Maybe don’t show me the strava stats
I’ve always been a late adopter when it comes to tech. The last person in my friendship group to get a mobile phone, I held out until the day I had to spend an hour and twenty minutes waiting in the car park of Balham Sainsburys because everyone was running late, but had no way of telling me.

When I started running in 1993 I wore a casio stopwatch that went up to one hour, before starting again at 00:00:00. I still have it, it still works, and I’ve never changed the battery. I just looked up when GPS watches were invented, and the first garmin went on sale 20 years ago. I bought one in 2014.
Why did I need a watch to tell me how fast I was running? I worried it would stop me from “running on feel” and listening to my body. Now I can’t imagine running without it. If I want to test whether I’m still running on feel, I just don’t look at my watch during the run, and check the data later. That way I can still run on feel, but also find out if my feelings are accurate.
I’m on my third garmin now, but still a fairly basic version (Forerunner 55) with all the alerts and suggestions switched off. I don’t want my watch to tell me what to do, or nag me to do more. The best thing about using a GPS watch is not having to do sums. Racing used to be a maths test: dividing your goal time by 26.2, writing down key splits on your hand, and re-calculating your pace at every mile marker.
Uploading my runs to strava, I love seeing my routes, and other people’s, to get ideas of where to run. Back in the pre map-my-run days, when I wanted to plan out a long run I genuinely had to get a piece of string and measure out a run on the A-Z or an ordnance survey map. Now I do an online version of this with the amazing OS app. But instead of writing the directions on my hand (hands were very important in the past), I can just look at the route on my phone in the middle of the run, and it tells me where I am.

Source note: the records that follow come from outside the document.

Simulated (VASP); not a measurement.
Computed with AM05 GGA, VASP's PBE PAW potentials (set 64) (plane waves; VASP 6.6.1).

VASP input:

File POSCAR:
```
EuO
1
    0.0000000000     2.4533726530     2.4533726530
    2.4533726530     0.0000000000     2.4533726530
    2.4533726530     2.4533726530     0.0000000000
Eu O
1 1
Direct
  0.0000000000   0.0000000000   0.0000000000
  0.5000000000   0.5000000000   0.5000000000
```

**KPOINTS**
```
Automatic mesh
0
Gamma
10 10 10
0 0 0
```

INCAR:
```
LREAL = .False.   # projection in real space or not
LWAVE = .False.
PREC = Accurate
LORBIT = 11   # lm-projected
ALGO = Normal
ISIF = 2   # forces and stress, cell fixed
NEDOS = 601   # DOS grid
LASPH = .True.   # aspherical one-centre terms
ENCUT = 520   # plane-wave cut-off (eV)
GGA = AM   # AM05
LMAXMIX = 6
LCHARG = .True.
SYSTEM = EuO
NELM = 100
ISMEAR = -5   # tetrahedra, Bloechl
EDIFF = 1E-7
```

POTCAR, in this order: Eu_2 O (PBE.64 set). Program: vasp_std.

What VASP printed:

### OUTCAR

Technology really is magic, and we’re lucky to have it. It has changed so much about running, it’s hard to remember what it used to be like. But last month, my free strava account was automatically upgraded to a subscription for a month, and I remembered that tech isn’t always good for you. At first, I was excited. What’s not to love about viewing our fitness trends over time, and training progress week by week?

What’s not to love? For me, this kind of analysis was de-motivating, and anxiety-inducing. When all my numbers are going up, I feel pressure to keep them there. When they’re going down, I feel depressed and frustrated I’m not making them go up again. This is what losing “running on feel” looks like to me. An overload of analysis which controls my feelings about running. I didn’t feel bad about my training before, but now that I can see the stats, I do.
Strava has tried not to make its language all about monster weeks, and to frame rest weeks as positive. But the colours, the numbers, the charts, they paint more of a picture than the words. If you’re a runner like me who is self-critical, and over-competitive, this is risky.
The month’s subscription just came to an end, and my account is back to normal, just in time for me to pick up a knee injury. So whatever happens now, at least not having to look at my declining fitness trend is a light in the darkness.